How Cities Are Using Strategic Design to Facilitate Mental Health
The flatness and sterility of Wall Street often comes across as cold and desolate. It’s not until you get a glimpse of the Charging Bull that you begin to feel relief that it’s not all gray glass and steel. The fierceness and energy of the bronze statue acts as a gate into a world away from the claustrophobic, narrow streets of the financial district. The greenery and openness of Battery Park beckons you to sit in its bubble of serenity. Even Lady Liberty, standing with confidence, seems to offer some momentary breath of fresh air.
True, cities provide an infinite number of economic, social, and educational opportunities, but there are also cons to urban living related to public health. Pollution, crime, and poor pedestrian design, to name a few, have been associated with stress, anxiety, depression, and overall lower quality of well-being. And, even though green spaces, including planting more trees, and building more parks, are often touted as solutions to improve public health, they often emphasize physical well-being, raising questions about the impact these spaces have on overall mental health. As more people migrate to urban centers, municipal governments face the challenge of not only accommodating the growing population, but also ensuring that all residents are healthy, both physically and mentally.
According to Layla McCay, a Tokyo-based psychiatrist, and founder of the Center for Urban Design and Mental Health, addressing mental health is complex, but there’s a huge opportunity to integrate mental health support structures in ongoing city planning discussions. “There is a role urban design can play in helping to prevent [mental health] disorders, and helping people who already have them,” she told City Lab.
Researchers studying the effects of urban living have argued that cities have the effect of stripping away the protective factors that foster mental health, says McCay. This includes a lack of greenery, and a lack of or poorly designed spaces that promote daily exercise, and social interaction. There’s also the anonymity factor. Even though city dwellers, like New Yorkers, see a lot of people every day, meaningful interactions aren’t a guarantee. And as people move from rural places to cities — leaving behind family and friends — having to build new social networks can make people more vulnerable to depression and anxiety.
But, is thoughtfully building spaces that are green, active, social, and safe the only solution to improving urban public health? Is tearing down, repurposing, and rebuilding cities the only approach to creating cities that have a more positive impact on mortality? Can existing structures provide a positive environment for improved public health?
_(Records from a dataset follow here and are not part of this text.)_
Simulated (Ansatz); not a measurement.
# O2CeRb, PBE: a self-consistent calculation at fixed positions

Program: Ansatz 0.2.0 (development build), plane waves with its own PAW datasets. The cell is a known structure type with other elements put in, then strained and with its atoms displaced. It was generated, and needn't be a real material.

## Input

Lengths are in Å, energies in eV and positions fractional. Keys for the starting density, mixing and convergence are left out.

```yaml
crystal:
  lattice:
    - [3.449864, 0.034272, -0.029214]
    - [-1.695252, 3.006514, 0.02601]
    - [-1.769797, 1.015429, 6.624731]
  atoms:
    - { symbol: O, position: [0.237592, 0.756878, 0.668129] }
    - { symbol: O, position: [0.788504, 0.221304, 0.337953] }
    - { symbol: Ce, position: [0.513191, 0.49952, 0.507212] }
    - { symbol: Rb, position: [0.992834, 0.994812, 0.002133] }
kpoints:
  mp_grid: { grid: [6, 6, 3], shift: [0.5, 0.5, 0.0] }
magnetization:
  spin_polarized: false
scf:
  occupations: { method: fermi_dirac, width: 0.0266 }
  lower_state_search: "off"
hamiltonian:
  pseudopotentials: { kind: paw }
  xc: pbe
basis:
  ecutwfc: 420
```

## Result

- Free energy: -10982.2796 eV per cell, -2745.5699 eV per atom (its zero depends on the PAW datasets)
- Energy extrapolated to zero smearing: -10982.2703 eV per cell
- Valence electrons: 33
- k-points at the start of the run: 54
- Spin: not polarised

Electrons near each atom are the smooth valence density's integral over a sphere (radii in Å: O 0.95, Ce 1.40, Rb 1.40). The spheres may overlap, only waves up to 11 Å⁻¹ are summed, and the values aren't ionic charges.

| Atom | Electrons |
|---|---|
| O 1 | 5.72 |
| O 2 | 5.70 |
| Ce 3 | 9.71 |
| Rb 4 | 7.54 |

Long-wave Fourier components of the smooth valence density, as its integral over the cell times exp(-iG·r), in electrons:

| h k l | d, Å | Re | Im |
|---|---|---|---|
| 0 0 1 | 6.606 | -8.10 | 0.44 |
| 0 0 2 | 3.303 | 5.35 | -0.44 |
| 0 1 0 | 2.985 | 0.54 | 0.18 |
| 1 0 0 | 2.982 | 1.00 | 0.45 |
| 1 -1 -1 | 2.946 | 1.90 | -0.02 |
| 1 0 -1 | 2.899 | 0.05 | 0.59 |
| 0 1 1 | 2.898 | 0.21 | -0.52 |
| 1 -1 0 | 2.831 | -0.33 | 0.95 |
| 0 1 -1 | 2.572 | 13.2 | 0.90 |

Researchers at the University of Warwick in England think so. According to their 2015 study, scenery is just as important as greenery in determining what makes positive environments. This can include “beautiful urban architecture, the sweep of docklands, or a gritty suburban river bank,” reports the Telegraph. The researchers asked people to rate the “scenicness” of over 210,000 pictures of Britain, and then compared those ratings to a 2011 Census report on how residents in those areas felt about their health.
One could assume that places with more green would yield higher ratings but the results show that areas rated as most scenic and uplifting weren’t often green spaces. “Just because a place is green doesn’t compel us to feel better on its own,” Chanuki Seresinhe told the Telegraph. “It seems to be that the beauty of the environment, as measured by scenicness, is of crucial importance.”
What does this mean for urban planning and public health? The Warwick study’s findings imply that how architecture and design is integrated, not just the number of greenery, matters in making cities more beautiful and improving public health.
For example, in the United States, structures such as freeway overpasses, bridges, and warehouses, are not beautiful to look at. More often than not, we’re inclined to rush past these structures as quickly as possible due to their gargantuan, brutal appearance. But some cities, like New York and Los Angeles, have attempted to blend the utility of their infrastructure with beauty by bringing together architects and designers to create works of public art that blended elements of nature with the built environment.
The City of Angels began an intensive revitalization effort to turn the Los Angeles River, which looks more like an abandoned freeway, into an actual river. The 2014 proposal by the U.S. Army Corps of Engineers includes removing pavement, and creating wetlands, among others that not only restores natural habitats, but also provides Los Angeles residents with water infrastructure, including clean, potable water, and recreational activities. Freshkills Park on New York’s Staten Island also underwent similar efforts. Once a landfill, the revitalization plans for the park included turning the former dump site into playgrounds and recreational areas with bioswales, and a solar farm.
These examples show that urban planners are in a unique position to not only artistically integrate, large-scale infrastructure into its surroundings, but also to shape the nature of arts and culture in their towns.
According to the Metropolitan Area Planning Council (MAPC) in Massachusetts, “urban planners can encourage the continual creation of art for public spaces and inspire cultural projects within their towns.” Making cities beautiful and better for public health doesn’t have to be just about green spaces and beautiful architecture. Cities can also incorporate more art into the environment in a variety of ways.
In 2015, the MAPC created an Arts and Planning toolkit to provide municipal staff and planners a resource that emphasizes creative placemaking — “a planning process that places arts at the center of shaping the character and vitality of neighborhoods, cities, towns, and regions.” Cities that integrate arts and culture into their city planning, encourage community participation in arts and culture projects, and focus on the community see better overall results than when focusing primarily on attracting outside tourism.
In Slate, Colin Ellard writes about the psychology of “boring architecture” and the impact that bland structures, like the Whole Foods Market in the Bowery, can have on city residents. In his study, Ellard took participants to key areas throughout New York City, and used a bracelet to measure alertness and response to threats. When he walked his participants to a spot midway along the blank facade of Whole Foods on Houston Street, Ellard observed his participants behaving awkwardly and trying to find something of interest to talk about. The data he gathered from the bracelets also showed that the participants were bored and unhappy. When asked to describe what they were feeling and the area, they used words such as bland, monotonous, and passionless.
In contrast, when Ellard’s participants stood in front of a small, lively sea of restaurants less than a block away from Whole Foods, the results were positive. The participants were more energetic, and experienced a higher state of arousal. They used more upbeat words to describe their feelings and their surroundings: lively, socializing.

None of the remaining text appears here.